Texas Holdem Poker


Texas Holdem is perhaps the hardest variation of poker there is. It is a game that requires a great deal of psychology and an understanding of probability. It requires the two to nine players to use a great deal of brain power. After understanding the game, you will see that it is really not that difficult at all. In the end, it is worth the prize, be it money, chips, or anything of the sort.

Texas Holdem Poker


Texas Holdem involves two or more players, seated in a circle and playing with a French deck of 52 cards. The typical number of players is nine. The game is played in a clockwise fashion.

Game play:

As each hand changes, the dealer button—the marker that indicates who the dealer is—moves to the next player. As the dealer, you have a favored position; meaning you get to act last, having seen everyone else play. The only time this doesn’t apply is at the start of the game, where the rest will play after the Dealer.

The two players left of the dealer have to post forced bets before cards are dealt. These bets are called blinds. The first player to the dealer’s posts a small blind and the second puts in a big blind. The big blind is typically double the small blind. When there are two players left, the dealer posts the small blind. Blind bets are so named because you post them before seeing your cards.

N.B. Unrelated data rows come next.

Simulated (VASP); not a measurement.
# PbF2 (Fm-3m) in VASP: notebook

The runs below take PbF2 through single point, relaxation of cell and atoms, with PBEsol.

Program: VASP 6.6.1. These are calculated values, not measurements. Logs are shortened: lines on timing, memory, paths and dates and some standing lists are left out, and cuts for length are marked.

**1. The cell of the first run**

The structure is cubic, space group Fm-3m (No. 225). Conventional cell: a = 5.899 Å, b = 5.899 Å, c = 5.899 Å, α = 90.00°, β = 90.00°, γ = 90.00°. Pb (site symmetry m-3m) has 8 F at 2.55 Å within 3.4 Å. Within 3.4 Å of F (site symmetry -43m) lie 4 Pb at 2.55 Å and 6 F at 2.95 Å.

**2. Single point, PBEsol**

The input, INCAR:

After blinds are posted, hole cards are dealt to each player. Hole cards are two cards. They are dealt face down. Once this is done, the game can now start in earnest.

The first player to the left of the one who posted the big blind makes the first move. He can either call (betting money equal to the one bet before you), raise (placing a bigger bet) or he can fold (discarding your cards face down and waiting until the next hand is dealt). Assuming all the players call the big blind (e.g. $6), the action goes to the small-blind-player left of the dealer. He can call $3 more (considering his small blind was half the big blind) to make up for the missing $3. If he doesn’t raise the bet, the action now goes to the big-blind-player, who raises if he wants to.

This whole process is called the Pre-Flop.

If the big-blind-player doesn’t raise, then we flop (cards are dealt face up to form hands. These are called community cards).

If a player had raised the big blind, then the rest would either raise that new bet, or call, or fold.

The Flop refers to when the three community cards are dealt to the middle of the table, face up. The players can use these cards to add to their two hole cards. After the flop, a new round begins with the first player left of the dealer. There is no blind bet applied in this round, meaning the player can either check (not betting when no one in front of you has bet. This is not the same as folding) or he can bet.

If he checks, the next player can check, and so on. If he bets, no one else can check. It’s either call, raise or fold from here. When everyone has made a bet (or checked), another round begins.

The Turn is the round after the Flop. In this round, a fourth card is dealt face up to the community cards. Another betting round begins after the turn has been dealt, as always, starting with the first player left of the dealer. The same format as that of the Flop round is applied here. This leads to the next round.

This next round is called The River. It is in this round that the fifth (the final) community card is dealt face up. The River is the final betting round. If this round ends with multiple players, a Showdown is required.

The Showdown is when the winner of the round (and the money) is determined. With all five community cards dealt, the players can combine their hole cards with any one of them. This is so they can create the best possible five-card hand. In this round, players can now reveal their cards. The winner is determined by using the poker hand rankings system.


These are the simplest of basics but that is where understanding the game begins. There are other concepts to learn so as to gain a deeper knowledge and understanding of the game. Firstly, though, you will need to understand these few concepts before delving deeper into the wonderful game of ultimate deception that is Texas Holdem Poker.